Kuwait voters say hot weather, fasting won''t stop them from balloting
A number of voters said Saturday hot weather temperature coinciding with Muslims' fasting month of Ramadhan would not stop them from heading to ballot stations to elect their candidates.
The voters, in separate statements to KUNA, said participating in National Assembly elections was a "national duty" on all voters.
Sadeq Dashti, a government employee who votes in the 3rd constituency, said participation in elections was important because they would restore trust of citizens in the essential legislative and supervisory role of the parliament.
He said he was taking part in elections for the 14th legislative term to contribute to the development of Kuwait through the election of the representative who would achieve national conciliation.
Bader Al-Zaid, a private sector employee, said the next parliament should be the house of achievements and development.
He wished future elections would not be held during summer especially during Ramadhan, where weather temperature could reach as high as 50 degrees.
Fatma Essa Abdullah, a mother, said she came to the ballot center to elect who she considered as the suitable candidate.
Zaina Abdullah Mohammad, a teacher, said voting was a "national duty and a constitutional right" for citizens.

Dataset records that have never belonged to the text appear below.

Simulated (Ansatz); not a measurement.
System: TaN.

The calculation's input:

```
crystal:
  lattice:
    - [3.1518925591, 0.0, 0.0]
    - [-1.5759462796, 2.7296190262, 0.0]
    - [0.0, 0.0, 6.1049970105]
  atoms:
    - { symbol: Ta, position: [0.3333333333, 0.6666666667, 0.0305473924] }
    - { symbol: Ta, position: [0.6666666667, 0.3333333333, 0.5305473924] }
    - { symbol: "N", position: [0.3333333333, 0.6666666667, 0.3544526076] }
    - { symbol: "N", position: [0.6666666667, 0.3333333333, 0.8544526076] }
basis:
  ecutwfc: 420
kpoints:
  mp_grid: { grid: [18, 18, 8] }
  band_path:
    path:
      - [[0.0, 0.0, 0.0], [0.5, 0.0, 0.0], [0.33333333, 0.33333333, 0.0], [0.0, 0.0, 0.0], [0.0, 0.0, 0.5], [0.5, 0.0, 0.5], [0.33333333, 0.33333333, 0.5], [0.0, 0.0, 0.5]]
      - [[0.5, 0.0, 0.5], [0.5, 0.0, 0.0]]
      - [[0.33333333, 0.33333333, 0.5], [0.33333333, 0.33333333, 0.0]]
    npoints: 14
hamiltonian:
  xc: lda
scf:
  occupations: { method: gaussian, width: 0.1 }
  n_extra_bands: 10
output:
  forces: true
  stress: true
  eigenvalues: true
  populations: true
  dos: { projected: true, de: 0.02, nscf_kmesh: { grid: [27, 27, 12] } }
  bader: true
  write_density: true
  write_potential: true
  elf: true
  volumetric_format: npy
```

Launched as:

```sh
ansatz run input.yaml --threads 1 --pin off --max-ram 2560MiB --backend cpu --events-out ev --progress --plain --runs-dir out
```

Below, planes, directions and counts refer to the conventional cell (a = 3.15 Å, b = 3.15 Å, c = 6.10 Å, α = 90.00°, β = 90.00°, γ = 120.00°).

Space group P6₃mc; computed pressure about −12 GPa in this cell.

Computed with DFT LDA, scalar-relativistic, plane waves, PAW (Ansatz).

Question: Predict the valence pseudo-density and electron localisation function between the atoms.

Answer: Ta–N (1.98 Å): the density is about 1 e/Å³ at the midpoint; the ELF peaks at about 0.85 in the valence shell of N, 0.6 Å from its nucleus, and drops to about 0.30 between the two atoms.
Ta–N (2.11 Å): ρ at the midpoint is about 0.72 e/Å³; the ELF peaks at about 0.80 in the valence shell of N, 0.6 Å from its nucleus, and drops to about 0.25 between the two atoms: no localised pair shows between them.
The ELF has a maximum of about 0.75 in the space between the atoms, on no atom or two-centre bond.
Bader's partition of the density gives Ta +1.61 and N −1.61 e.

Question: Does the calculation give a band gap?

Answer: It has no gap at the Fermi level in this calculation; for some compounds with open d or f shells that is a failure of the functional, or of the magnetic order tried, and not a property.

Areej Jassem Mohammad, a female engineer in the public works ministry, said "we have a duty to preserve Kuwait and its security and work on its development by using our right to elect whoever we see suitable." Sabah Al-Shimmiri, a male retiree, said participation of voters reflected their desire to safeguard constitutional and democratic merits.
He said electing suitable candidates would create a solid parliament that would lead the march of reform.
Al-Shimmiri called for the improvement of the electoral process in order to facilitate voting.
Saud Al-Jaber, an accountant, said voters needed a true democracy which mean their participation in decision making and questioning their representatives.